Advice Needed Regarding pfSense with DMZ interface and Public IPs
-
Hello,
Through my ISP provider I have block of IPs which I want to use for my DMZ interface (web server, mail server, ftp server). I’m currently got version 2.1.5 pfSense installed where pfSense is setup as PPPOE using my username and password to get access to the internet through the LAN interface which is working and my ADSL modem router set in Bridge mode. The LAN interface is set at the default subnet 192.168.1.1.
Is it preferable to have the ADSL modem set with the PPPOE credentials and have the WAN interface of pfSense setup using the static IP configuration option using the first Public IP as the gateway and next Public IP as the IP address or my current setup where the first public IP is set at the DMZ NIC; not sure if this will work.
Was also reading about 1:1 NAT where the Public IPs are pointing to the private IPs on the machine
216.xxx.xx.xx -> 172.16.0.2Are there any good tutorials regarding DMZ setup with Public IPs.
Any help would be much appreciated.
Karl
-
I can't answer your PPPoE questions, but I use a range of public IPs that I map to DMZ'd servers. Use Firewall - Virtual IPs to have pfSense handle your public IP addresses. Then create a port-forward for each service via Firewall - NAT - Port Forward that maps one of the Virtual IPs to an LAN IP address and port. Create firewall rules so that anything in DMZ only has access to WAN, not LAN. ALso add a rule so that DMZ doesn't have access to any pfSense admin interfaces, like blocking access to ports 80/443 on DMZ Address.
-
Use Firewall - Virtual IPs to have pfSense handle your public IP addresses.
Yes I'm aware of the Virtual IPs I'm just not sure how to setup the Public IPs and Private IPs.

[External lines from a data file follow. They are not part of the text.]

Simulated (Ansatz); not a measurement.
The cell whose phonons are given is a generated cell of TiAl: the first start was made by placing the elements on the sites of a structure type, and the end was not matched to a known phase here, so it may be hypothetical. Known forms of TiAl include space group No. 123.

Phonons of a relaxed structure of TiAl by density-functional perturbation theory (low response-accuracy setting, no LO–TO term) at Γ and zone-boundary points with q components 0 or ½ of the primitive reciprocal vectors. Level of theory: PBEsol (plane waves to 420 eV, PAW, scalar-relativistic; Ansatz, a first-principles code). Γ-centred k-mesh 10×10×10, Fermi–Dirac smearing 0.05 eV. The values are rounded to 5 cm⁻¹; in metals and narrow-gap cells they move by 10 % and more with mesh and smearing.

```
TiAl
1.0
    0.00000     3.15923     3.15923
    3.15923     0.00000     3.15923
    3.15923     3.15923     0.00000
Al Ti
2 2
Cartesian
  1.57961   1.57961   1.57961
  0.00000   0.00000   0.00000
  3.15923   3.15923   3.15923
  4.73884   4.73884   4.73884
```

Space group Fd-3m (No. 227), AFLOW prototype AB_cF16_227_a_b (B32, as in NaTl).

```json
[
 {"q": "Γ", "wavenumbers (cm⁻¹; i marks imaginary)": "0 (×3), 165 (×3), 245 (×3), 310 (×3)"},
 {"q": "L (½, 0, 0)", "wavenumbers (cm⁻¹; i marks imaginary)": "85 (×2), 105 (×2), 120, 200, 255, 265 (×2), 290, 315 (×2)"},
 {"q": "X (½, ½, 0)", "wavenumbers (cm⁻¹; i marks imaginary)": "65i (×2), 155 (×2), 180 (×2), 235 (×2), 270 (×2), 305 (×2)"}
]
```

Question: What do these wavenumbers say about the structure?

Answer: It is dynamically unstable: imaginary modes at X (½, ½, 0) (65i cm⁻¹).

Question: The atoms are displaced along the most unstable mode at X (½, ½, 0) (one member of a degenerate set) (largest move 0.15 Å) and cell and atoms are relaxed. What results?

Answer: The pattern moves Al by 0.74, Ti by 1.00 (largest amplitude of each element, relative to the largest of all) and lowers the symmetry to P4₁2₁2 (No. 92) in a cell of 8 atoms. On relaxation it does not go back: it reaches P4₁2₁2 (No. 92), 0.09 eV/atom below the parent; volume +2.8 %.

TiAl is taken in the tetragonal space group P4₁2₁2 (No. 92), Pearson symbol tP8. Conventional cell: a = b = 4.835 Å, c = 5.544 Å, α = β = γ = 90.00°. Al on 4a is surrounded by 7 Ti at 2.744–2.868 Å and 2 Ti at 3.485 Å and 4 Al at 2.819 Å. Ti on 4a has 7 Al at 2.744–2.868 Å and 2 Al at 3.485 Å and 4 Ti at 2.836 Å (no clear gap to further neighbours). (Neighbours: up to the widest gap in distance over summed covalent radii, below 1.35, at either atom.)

Example if I have my web server NIC is set at 172.16.0.2 would the DMZ NIC on the pfSense box need to have it's IP set at the same subnet 172.16.0.1 as its gateway. I'm coming from windows server and ISA 2006 environment. I'm just having a hard time grasping pfSense.
-
pfSense is no different than any other router at the network level. If your DMZ subnet is 172.16.0.0/24 then your other servers should also be in that same subnet. Then you can use firewall rules to cordon off the DMZ from other network segments.